It is a tiny tiny room, with enough space to fit just me.
Wherever I go, my closet comes with me, surrounding me.
I have never been anywhere without it, it is my constant companion.
With wooden walls so thick that nobody was able to break in.
With a door so tightly locked that no-one was welcome.
But my closet is heavy.
It’s dark.
It’s lonely.
It’s suffocating.
It’s a burden to carry around.
A burden
Because it’s the proof that I’m not the change I wish to see in the world.
It’s the proof that I do not practice what I believe in.
It is the proof that I am a COWARD.
I hate it, it’s asphyxiating.
Yet, I stay in.
Reminded every second of the day, by its walls, by its locks, by its darkness that has somehow been able to reach up to my lungs to prevent the words from coming out, that I’m living a lie.

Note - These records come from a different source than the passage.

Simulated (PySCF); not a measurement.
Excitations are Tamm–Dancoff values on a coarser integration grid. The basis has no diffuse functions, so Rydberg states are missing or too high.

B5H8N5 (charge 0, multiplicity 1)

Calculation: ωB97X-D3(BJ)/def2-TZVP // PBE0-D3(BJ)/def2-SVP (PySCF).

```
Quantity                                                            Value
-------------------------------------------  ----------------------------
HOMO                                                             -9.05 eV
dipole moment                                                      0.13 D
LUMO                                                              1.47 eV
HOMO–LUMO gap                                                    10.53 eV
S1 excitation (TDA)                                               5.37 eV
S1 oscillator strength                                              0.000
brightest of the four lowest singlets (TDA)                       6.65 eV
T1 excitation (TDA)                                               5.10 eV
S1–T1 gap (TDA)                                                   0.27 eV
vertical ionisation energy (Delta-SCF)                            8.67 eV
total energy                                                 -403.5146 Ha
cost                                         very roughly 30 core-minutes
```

That my limit, is not the sky, no, it’s that door.
How sad.

One night, there appeared in my closet a dim light; a light of hope, change, courage? I don’t know. All I know was that there was a light.
It was the night I found out about Meem.
I read about Meem.
I read and I read and with every article, the light grew brighter, with every story, my heart grew stronger, and with every accomplishment, one bolt on the door was unlocked.
My door is now completely unlocked, all I have to do is open it and let people in.
One day it fit just me, the next two people, a week later three, and it is now making room for three hundred and more.
When I first went to the house, I felt, for the first time in my life, how the world looks without my closet, without the walls, without the shields, just me.
How transparent.
I was not used to this at all.
I felt like I was wearing see-through clothes.
My deepest darkest secret was now a fact; I wouldn’t be there if it wasn’t.
But when I leave the house, my closet is waiting at the door, as if saying “wein baddik trou7e”.
And I step right back in. Willingly. Pathetically.
Some days I open the door and peek out at my family, I imagine them inside, with me.
No, I imagine I am outside, with them.
This day will come.
It will.
And when it does, when that day arrives, when I step out of Meem’s house to head home, see my closet waiting, with a big smile on my face, I will grab that ax, and smash it, smash the hell out of it, pour gasoline on the crumbs, and set them on fire, then I will pick up the ashes, and put them in a jar and let them feel how it’s like to be forever confined.

Oh by the way, no, I don’t hold grudges.